Unicode support

Kent Karlsson kentk@md.chalmers.se
Tue, 9 Oct 2001 11:58:06 +0200


Just to clear up any misunderstanding:

----- Original Message -----
From: "Ashley Yakeley" <ashley@semantic.org>
To: "Haskell List" <haskell@haskell.org>
Sent: Monday, October 01, 2001 12:36 AM
Subject: Re: Unicode support


> At 2001-09-30 07:29, Marcin 'Qrczak' Kowalczyk wrote:
>
> >Some time ago the Unicode Consortium slowly began switching to the
> >point of view that abstract characters are denoted by numbers in the
> >range U+0000..10FFFF.
>
> It's worth mentioning that these are 'codepoints', not 'characters'.

Yes, but characters are allocated to code points (or rather code positions).

> Sometimes a character will be made up of two codepoints, for instance an
> 'a' with a dot above is a single character that can be made from the
> codepoints LATIN SMALL LETTER A and COMBINING DOT ABOVE.

Well, those ARE characters, which together form a GRAPHEME (which is
what Joe User would consider to be a character). Those two happen to
'combine' in NFC to LATIN SMALL LETTER A WITH DOT ABOVE.
But that is just that example. LATIN SMALL LETTER R and COMBINING
SHORT STROKE OVERLAY (yes, this is used in some places, but will never get
a precomposed character) are left as is also for NFC. Both of these examples,
for either normal form, MAY each be handled by one (ligature, if you like) glyph or
by two (overlaid) glyphs by a font.

Further, some code points are permanently reserved for UTF-16 "surrogates",
some are permanently reserved as non-characters(!), some are for
private use (which can be used for things not yet formally encoded,
or things that never will be encoded) and quite a lot are reserved for
future standardisation.

The 8, 16, or 32-bit units in the encoding forms are called 'code units'.
E.g. Java's 'char' type is for UTF-16 code units, not characters!
Though a single UTF-16 code unit can represent a character in the BMP
(if that code position has a character allocated to it). In many cases, but
definitely not all, a single character, in its string context, is a grapheme too.

In summary:

    code position (=code point): a value between 0000 and 10FFFF.

    code unit: a fixed bit-width value used in one of the encoding forms
        (often called "char" in programming languages).
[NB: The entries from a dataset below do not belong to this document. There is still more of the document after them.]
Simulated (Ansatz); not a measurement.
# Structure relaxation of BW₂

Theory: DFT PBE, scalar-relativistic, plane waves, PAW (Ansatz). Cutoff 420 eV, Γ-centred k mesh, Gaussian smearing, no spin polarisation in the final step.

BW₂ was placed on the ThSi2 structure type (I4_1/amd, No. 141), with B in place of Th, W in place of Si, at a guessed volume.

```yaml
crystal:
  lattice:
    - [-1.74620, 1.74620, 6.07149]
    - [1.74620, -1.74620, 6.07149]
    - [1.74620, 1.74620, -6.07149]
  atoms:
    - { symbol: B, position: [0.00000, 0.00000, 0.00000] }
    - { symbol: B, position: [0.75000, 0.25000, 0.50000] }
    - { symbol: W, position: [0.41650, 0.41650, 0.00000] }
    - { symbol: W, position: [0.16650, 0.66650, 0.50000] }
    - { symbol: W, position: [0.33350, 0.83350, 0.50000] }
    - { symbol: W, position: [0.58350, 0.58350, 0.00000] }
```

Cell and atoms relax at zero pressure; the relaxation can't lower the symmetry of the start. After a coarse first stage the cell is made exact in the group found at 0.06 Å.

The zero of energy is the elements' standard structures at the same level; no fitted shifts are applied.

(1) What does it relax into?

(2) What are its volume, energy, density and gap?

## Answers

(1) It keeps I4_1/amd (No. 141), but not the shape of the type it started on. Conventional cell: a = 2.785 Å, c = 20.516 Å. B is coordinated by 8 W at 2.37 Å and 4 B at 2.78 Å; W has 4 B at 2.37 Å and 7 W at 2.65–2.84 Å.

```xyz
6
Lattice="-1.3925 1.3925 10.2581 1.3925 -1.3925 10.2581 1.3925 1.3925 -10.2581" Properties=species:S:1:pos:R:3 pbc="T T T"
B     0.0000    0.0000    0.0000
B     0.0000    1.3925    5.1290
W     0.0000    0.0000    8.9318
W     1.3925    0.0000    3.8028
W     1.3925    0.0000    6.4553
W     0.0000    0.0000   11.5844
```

    character: hard to give a proper definition (the 10646 one does not
        say anything), but in brief roughly "a thing deemed worthy of being
        added to the repertiore of 10646".

    grapheme: a sequence of one or more characters that naïve users
        think of as a character (may be language dependent).

    glyph: a piece of graphic that may image part of, a whole, or several
        characters in context.  It is highly font dependent how the exact mapping
        from characters to positioned glyphs is done.  (The partioning into
        subglyphs, if done, need not be tied to Unicode decomposition.)
        For most scripts, including Latin, this mapping is rather complex
        (and is yet to be implemented in full).

> Perhaps this
> makes the UTF-16 'surrogate' problem a bit less serious, since there
> never was a one-to-one correspondence between any kind of n-bit unit and
> displayed characters.

With that I agree.

        Kind regards
        /kent k


>
> --
> Ashley Yakeley, Seattle WA